[I18n-sig] Extending definition of errors argument to codecs

Tom Emerson tree@basistech.com
Tue, 15 May 2001 15:28:05 -0400

I'd like to propose an extension to the Codec error reporting mechanism:

The 'errors' argument to encode/decode et al. would be much more
useful as a callable object. The current semantics of 'strict',
'ignore', and 'replace' are trivially implemented in this scheme,
while allowing a specific application to extend a codec with custom
error handling if necessary. Something along the lines of:

class CodecError:
    def __call__(self, bytes):

class CodecError_Replace ( CodecError ):
    def __call__(self, bytes):
        return u'\uFFFD'

class CodecError_Strict ( CodecError ):
    def __call__(self, bytes):
        raise UnicodeError, "cannot map byte range to Unicode"

Why would this be useful? I'm working text that purports to be in Big
5, but in fact it is encoded with CP950. CP950 is identical to Big 5
except that it has a handful of extra codepoints in the 0xF9 VDA block
(taken from the Eten extension). When using the current Big 5 codec on
these files I sometimes blow up because of these extended
characters. I would love to be able to do something like:

class CodecError_CP950 ( Codec_Error_Strict ):
    def __call__(self, bytes):
        if bytes == '\xf9\xd6':
            return u'\u7881'
        Codec_Error_Strict.__call__(self, bytes)

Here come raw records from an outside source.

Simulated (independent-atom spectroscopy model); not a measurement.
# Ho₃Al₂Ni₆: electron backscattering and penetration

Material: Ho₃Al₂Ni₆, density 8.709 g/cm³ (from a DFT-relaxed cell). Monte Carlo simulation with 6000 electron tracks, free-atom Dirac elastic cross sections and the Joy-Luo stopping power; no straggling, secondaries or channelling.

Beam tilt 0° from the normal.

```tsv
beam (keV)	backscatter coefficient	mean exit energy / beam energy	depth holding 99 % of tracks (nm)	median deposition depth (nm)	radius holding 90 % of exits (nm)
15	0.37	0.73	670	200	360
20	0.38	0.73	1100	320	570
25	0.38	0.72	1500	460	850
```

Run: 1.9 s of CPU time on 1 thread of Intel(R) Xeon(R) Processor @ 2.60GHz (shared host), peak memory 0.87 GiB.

This effectively allows me to expand upon the repertoire encoded by a
the codec without modifying the tables and rebuilding (as I do now as
a work around), generating new tables, or whatever else.

Food for thought. The above design is off-the-cuff, but I think it is
close to my thoughts on the matter.

OK, flame away.


Tom Emerson                                          Basis Technology Corp.
Sr. Sinostringologist                              http://www.basistech.com
  "Beware the lollipop of mediocrity: lick it once and you suck forever"